2016 was widely reported as an annus horribillis for UK commuters with strikes, faults, delays and rising prices combining to create a perfect storm of frustration and misery. This year it appears the tipping point has been reached, with almost three in five workers in the consultancy sector re-thinking travel arrangements for the coming months, according to new research from global workspace provider Regus.
The survey shows that 59% of consultancy workers are looking to ‘work remotely in order to improve their travel schedule’.
Recent reports estimate that today’s average UK commute takes anywhere from 55 to 90 minutes with more than 3 million workers regularly facing journeys of two hours plus to get to and from work. Research has found that the commute has a detrimental effect on wellbeing, with the Office of National Statistics reporting that commuters have lower life satisfaction, lower levels of happiness and higher anxiety.
According to Richard Morris, UK CEO Regus, these factors are leading commuters to question the logic of traditional working practices.
Morris comments: “The commute has rarely been a joyful experience but last year seems to have been particularly challenging for vast numbers of workers. Train problems have been well documented but the situation for those driving to and from the office is equally frustrating.
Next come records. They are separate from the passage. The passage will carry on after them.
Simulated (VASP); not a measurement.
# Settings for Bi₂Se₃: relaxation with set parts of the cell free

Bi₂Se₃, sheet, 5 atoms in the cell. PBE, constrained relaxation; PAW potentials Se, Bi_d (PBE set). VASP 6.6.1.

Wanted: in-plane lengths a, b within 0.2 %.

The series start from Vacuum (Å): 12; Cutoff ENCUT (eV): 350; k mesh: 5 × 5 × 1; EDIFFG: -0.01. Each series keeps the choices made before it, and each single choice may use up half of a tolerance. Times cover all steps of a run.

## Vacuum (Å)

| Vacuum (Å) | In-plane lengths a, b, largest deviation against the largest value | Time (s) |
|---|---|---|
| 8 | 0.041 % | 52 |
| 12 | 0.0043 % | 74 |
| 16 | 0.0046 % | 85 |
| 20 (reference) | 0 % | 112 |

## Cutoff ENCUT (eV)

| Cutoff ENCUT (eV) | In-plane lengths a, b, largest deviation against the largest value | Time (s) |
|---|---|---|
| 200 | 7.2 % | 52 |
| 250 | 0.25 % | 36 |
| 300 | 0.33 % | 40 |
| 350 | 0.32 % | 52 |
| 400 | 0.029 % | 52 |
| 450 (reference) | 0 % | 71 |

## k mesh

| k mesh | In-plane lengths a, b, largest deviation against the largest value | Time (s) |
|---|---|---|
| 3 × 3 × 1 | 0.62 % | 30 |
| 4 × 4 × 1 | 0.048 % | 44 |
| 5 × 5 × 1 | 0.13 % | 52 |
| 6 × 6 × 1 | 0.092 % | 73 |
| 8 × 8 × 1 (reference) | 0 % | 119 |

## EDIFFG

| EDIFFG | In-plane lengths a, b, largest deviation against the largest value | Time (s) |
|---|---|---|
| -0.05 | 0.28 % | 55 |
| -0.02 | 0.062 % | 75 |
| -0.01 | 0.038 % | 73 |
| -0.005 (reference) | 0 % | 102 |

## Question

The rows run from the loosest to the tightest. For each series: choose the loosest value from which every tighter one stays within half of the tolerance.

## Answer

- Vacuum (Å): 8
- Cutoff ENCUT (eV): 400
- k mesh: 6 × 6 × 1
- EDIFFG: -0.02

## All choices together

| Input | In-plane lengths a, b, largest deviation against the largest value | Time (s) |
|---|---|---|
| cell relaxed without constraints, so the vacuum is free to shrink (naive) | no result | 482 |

“The survey tells us that workers in the consultancy sector are no longer willing to accept the stress and expense of the commute and are looking at flexible working solutions that enable them to gain this time back, work nearer to home and enhance productivity.
“Whilst working flexibly won’t be a fit for every type of job there are millions of people across the UK for whom this more agile approach to the working day makes perfect sense. With almost three fifths of workers in the sector thinking this way, this year looks set to herald the beginning of the end for the out-dated, costly and time-consuming journey to one fixed place of work.”